The Tatzelwurm Waterfall was actually a pair of attractive waterfalls on the Auerbach (despite the singular name), but I’ve stuck with the singular reference to the falls since that seemed to be what was sticking in the literature. In any case, the pair of waterfalls that I’ve seen in my visit were each said to be about 10m high and they were each fronted by bridges. There may be more waterfalls further downstream but I was content to have my fix of the first two that I saw, especially given the heavy rain at the time.
From the spacious car park (see directions below), I followed a footpath that followed along the Auerbach downstream as it descended alongside the first of the Tatzelwurm Waterfalls. After about 150m from the car park, I found myself on a stone bridge standing right in front of what I called the Upper Tatzelwurm Waterfall, which possessed more of a twisting and sloping characteristic.Continuing on the descent for another 140m or so, the trail made a bend towards the village of Tatzelwurm. However, shortly after that bend (before reaching the village), there was a spur trail on the right that descended a series of steps towards a wooden footbridge right in front of the Lower Tatzelwurm Waterfall. That bridge was the dead-end of this spur path.
The lower waterfall had more of a plunging characteristic accompanied by a smaller tier fronting it. In my mind, this was the more attractive of the two main drops of the waterfall that I saw. Again, given the rain during my visit, I had my fill of this falls then headed back the way I came to avoid any more potential for water damage on the camera.
Overall, I wound up walking about 800m round trip, and I spent about 40 minutes in the rain.
As far as nomenclature goes, I tend to refer to this waterfall in its plural form as the Tatzelwurm Waterfalls despite what the literature tends to prefer. That said, I’ve also seen this referred to as the Wasserfall Tatzelwurm as well as the Wasserfälle Tatzelwurm (the latter apparently in agreement with me about pluralizing the falls).
The Tatzelwurm Waterfall was close to the Austrian border not far from Kufstein. While we went to this waterfall directly from the Josefsthaler Waterfalls (whose directions you can see on that page), I’ll first describe the driving directions from Munich. I’ll get into the waterfall-to-waterfall driving directions later.

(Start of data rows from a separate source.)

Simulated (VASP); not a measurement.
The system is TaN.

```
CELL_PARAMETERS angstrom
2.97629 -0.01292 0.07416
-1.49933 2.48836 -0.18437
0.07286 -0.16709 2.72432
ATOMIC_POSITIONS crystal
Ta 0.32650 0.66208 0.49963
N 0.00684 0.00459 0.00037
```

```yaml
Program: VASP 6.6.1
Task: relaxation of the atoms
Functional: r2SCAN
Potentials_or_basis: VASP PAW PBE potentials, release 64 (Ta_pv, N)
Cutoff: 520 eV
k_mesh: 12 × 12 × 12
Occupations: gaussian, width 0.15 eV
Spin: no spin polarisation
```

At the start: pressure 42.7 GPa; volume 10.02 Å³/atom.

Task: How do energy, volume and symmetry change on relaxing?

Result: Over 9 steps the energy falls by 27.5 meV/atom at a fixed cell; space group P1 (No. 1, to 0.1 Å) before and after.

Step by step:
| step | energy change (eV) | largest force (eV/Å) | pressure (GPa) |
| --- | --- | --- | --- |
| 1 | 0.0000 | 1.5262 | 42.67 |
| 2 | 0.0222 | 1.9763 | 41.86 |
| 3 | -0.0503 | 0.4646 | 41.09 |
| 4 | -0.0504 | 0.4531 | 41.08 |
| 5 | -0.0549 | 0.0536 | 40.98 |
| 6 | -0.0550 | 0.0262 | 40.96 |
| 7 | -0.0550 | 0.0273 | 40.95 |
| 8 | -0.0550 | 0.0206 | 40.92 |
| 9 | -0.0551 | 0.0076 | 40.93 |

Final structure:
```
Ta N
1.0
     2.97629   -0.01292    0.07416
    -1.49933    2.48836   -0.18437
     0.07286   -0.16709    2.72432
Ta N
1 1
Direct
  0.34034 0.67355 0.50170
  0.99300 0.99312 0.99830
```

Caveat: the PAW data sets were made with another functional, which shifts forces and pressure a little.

From Munich, the quickest route would be to head south on the A8 autobahn for about 57km to the A93 autobahn. Then, I’d head south on the A93 for another 20km before getting off at the exit 59 near Oberaudorf. Once off the autobahn, we’d then turn left onto Tiroler Straße and head west through the town of Oberaudorf via Kufsteinerstraße then turning right onto Rosenheimerstraße.
Next, we’d turn left onto the Tatzelwurmstraße, whose turnoff was right after the bridge over the Auerbach Creek. We’d then continue west on this road (eventually becoming the B307 Road) for about 9km before turning left onto a signed turnoff leading to the Tatzelwurm Waterfall. We’d then follow the spur road for another 750 before reaching the spacious car park shortly after the bridge over the Auerbach.
This 93km drive would take around 75 minutes without traffic.
Starting from the Josefsthaler Waterfalls street parking in Josefsthal (see that post for directions to get there), we then drove back along the Josefsthalerstraße to the B307. After turning right to go east on the B307, we then followed this road for about 23km before turning right onto the signposted turnoff for the Tatzelwurm Waterfall.
This drive took us about 35 minutes.
For context, Munich was 82km (under an hour drive) northwest of Oberaudorf, 90km (about an hour drive) northwest of Kufstein, Austria, about 89km (over an hour drive) north of Garmisch-Partenkirchen, 133km (over 90 minutes drive) northeast of Füssen, and 144km (over 90 minutes drive) west of Salzburg, Austria.